Helen Lambert, 76, said she and her husband drove to Charleston for the celebration because “it’s not over until the lady in the pantsuit says it’s over.” Lambert said she has been a resolute supporter of the Clintons for decades. But Hillary has a special place in Lambert’s heart. “She’s so brilliant and so experienced,” Lambert said. “She’s smarter than all of those men … I just don’t have any room in my brain or my heart for anybody but Hillary.” Phyllis Rutledge, 76, agreed, saying, “I know she’s gonna be president.”
Keith Gwinn, 54, said he blames “the media hype” for prematurely ending the race. “If it is over why haven’t they declared him the winner?” he said in reference to the presumptive nominee, Sen. Barack Obama. Gwinn said he is eagerly anticipating the May 31 decision of the Democratic Party’s Rules and Bylaws Committee, which will decide whether and how much weight to allocate to Michigan and Florida voters. (The national party stripped both states of their delegations as punishment for holding their primaries early, a decision that may be reversed by the rules committee). Barbara Yeager, 71, went even further, saying she’d like to see Clinton take her bid all the way to Denver. Yeager said a contested convention would be a way for Clinton to defy the media and win the nomination; she believes a convention floor fight would be exciting—and wouldn’t hurt the party. “The media decides [the nomination] well in advance, and that’s a shame,” Yeager said. “TV has given her opponent way too much free time in coverage that she did not have equal access to.”
Many in the crowd were hostile toward Obama. Jeanne Kendall, a 64-year-old lifelong Democrat from Eleanor, W. Va., thinks he’s arrogant and said she’ll sit out in November if he’s the nominee. “If Obama wanted to win in West Virginia he should have made more visits,” she said. “I don’t think he thinks we come up to his standards.”
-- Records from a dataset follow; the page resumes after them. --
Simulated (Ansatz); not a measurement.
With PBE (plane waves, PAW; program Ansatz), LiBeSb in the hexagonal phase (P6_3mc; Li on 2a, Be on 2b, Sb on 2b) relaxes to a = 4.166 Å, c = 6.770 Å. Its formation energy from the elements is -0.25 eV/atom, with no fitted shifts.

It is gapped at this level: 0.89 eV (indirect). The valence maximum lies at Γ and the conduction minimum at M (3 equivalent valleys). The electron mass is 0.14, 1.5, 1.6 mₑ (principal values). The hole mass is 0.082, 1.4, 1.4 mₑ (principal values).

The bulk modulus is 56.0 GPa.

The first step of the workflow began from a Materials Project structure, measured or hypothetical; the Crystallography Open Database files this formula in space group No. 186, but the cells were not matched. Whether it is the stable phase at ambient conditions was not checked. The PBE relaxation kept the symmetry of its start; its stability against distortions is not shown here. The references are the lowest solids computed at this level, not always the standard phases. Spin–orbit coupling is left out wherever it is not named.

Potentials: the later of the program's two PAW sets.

There was an ugly tone to some of the crowd’s comments about Obama. Menina Parsons, a 45-year-old Democrat from Milton, said she will not vote if Obama becomes the nominee. She said she is concerned about his “black supremacist” preacher and worries that Obama has family ties to radical Muslims (which is not true). Parsons said that because of these alleged ties, “if Obama gets in I’m concerned that the terrorist is gonna have an easier way in. I don’t think he’s real. I don’t think he’s American.” Margaret Conner, who said she is “100 percent” Democrat, said she’ll vote for McCain over Obama because she is alarmed by Obama’s association with the Rev. Jeremiah Wright and, more generally, she is suspicious of Obama’s “background, his heritage.” Conner said most of her Democratic friends also plan to vote Republican if Obama wins the nomination.
If Clinton’s team was aware of the kind of sentiments that helped pump up their 41-point margin, they didn’t let on. A jubilant Terry McAuliffe, the campaign’s chairman, ran up the aisle of the campaign’s charter plane en route to Washington late last night and shouted at the press, “West Virginia, baby! We are sweeping this thing!”